We begin in 1941. “As German bombs are falling, a tiger escapes from his zoo, padding through ruined streets and onwards, to ridge above the village of Gaina. His nocturnal visits hold the villagers in terrified thrall. But for one boy, the tiger is a thing of magic- ‘Shere Khan’ awoken from the pages of ‘The Jungle Book’. Natalia [our narrator] is the granddaughter of that boy. Now she is a doctor. It is the 1980s and she is visiting after another war that has devastated her region. On this journey she receives word that her beloved grandfather has died, far from their latest home, in circumstances shrouded in mystery.” [Cover blurb.] And so our story begins, weaving through history, family reminiscences and local folklore – somewhat in the manner of the Latin magic realists, but Tea is no imitator or parodist. We have here a distinctive and impressive new voice.

Score: ****
TEA OBREHT: The Tiger’s Wife, Weidenfeld & Nicholson pb, pp 336, rrp $30

This Weeks Poem

“The Poor Commissioners” by Cate Kennedy whom we will be speaking with, in a couple of weeks.

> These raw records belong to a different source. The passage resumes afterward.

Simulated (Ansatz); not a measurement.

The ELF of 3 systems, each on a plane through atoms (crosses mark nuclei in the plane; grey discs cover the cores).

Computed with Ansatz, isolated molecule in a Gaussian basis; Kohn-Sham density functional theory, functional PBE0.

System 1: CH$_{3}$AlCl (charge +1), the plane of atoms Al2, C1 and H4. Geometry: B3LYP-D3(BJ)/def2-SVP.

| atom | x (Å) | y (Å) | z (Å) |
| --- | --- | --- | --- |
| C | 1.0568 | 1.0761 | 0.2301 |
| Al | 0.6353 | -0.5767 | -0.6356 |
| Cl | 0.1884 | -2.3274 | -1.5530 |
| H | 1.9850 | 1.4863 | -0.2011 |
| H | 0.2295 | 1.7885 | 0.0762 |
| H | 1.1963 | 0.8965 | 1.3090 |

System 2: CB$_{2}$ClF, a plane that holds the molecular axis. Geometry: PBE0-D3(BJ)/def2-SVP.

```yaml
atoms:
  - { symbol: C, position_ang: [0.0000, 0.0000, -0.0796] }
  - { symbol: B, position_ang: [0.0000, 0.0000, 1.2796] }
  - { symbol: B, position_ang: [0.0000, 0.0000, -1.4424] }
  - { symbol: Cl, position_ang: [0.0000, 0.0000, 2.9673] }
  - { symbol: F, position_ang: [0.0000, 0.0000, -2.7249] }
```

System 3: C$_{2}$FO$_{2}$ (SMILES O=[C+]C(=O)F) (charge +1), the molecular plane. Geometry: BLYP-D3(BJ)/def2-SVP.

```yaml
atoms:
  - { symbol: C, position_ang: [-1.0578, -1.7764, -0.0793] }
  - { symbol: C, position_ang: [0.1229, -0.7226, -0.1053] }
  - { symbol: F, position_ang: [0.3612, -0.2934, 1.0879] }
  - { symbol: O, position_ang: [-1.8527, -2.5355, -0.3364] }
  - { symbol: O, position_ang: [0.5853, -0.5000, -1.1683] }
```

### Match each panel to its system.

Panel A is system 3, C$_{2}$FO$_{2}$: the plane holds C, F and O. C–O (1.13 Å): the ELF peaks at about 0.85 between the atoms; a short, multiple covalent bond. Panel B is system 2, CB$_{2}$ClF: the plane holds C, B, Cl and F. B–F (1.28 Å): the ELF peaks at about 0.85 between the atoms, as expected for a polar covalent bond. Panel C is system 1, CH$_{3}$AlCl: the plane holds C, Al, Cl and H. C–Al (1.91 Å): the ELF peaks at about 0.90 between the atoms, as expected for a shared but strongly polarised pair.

This week you heard LINDA RONSTADT singing “A La Orilla…” from a 2010 CD of THE CHIEFTAINS and various Mexican bands/singers plus the ubiquitous RY COODER, “San Padricios”

Monday, May 2, 2011

April 26th

Book & Publishing News:

* THREE finalists have been named for 2011 Miles Franklin Award:
KIM SCOTT for “Dead Man Dancing”, ROGER McDONALD, “When Colts Ran Free” and CHRIS WOMERSLEY, “Bereft”. Scott’s is my pick, but I suspect Womersley’s will win.

* The Australian/Vogel Award [for best new novel] will be decoded from BOMY ASH, JADE MAITRE and ROHAN WILSON. See Saturday’s WEEKEND REVIEW for lots of detail plus a sample of their work.

* Book-to-film No 29: I watched “War And Peace” for the first time [on DVD] recently: a very long film with great battle scenes, but very melodramatic. Audrey Hepburn steals the show utterly. I’m ashamed to say I’ve not read the book…yet.

* NEXT WEEK I hope to speak with LESLIE CANNOLD about her novel.”The Book Of Rachael” which I reviewed last week.

* I think it was good to see “The Age” continuing the discussion of what Anzac Day means “Commemorate” not “celebrate” was a theme as well as questioning whether we want it to be our “national day”. I wonder what the day means to those who do not attend services or go to the MCG on the day.

* And to continue: should we remember Indigenous warriors who fought and died to defend their land…on Anzac day?

‘THE BLURB’ welcomes comment: email me c/e Pulse or phone us during the program.

This Week’s Interview: Gerard Windsor author of “All Day Long The Noise Of Battle

I was privileged today to speak for 20 minutes with GERARD WINDSOR – historian, novelist and memoirist – about his well-reviewed new book, “All Day Long The Noise Of Battle” which looks in exhaustive detail at the three-day battle fought by “C” Company of the 7th Battalion RAR in Phuoc Tuy in February 1968
[as part of the Allies’ preparation for the “Tet Offensive”.]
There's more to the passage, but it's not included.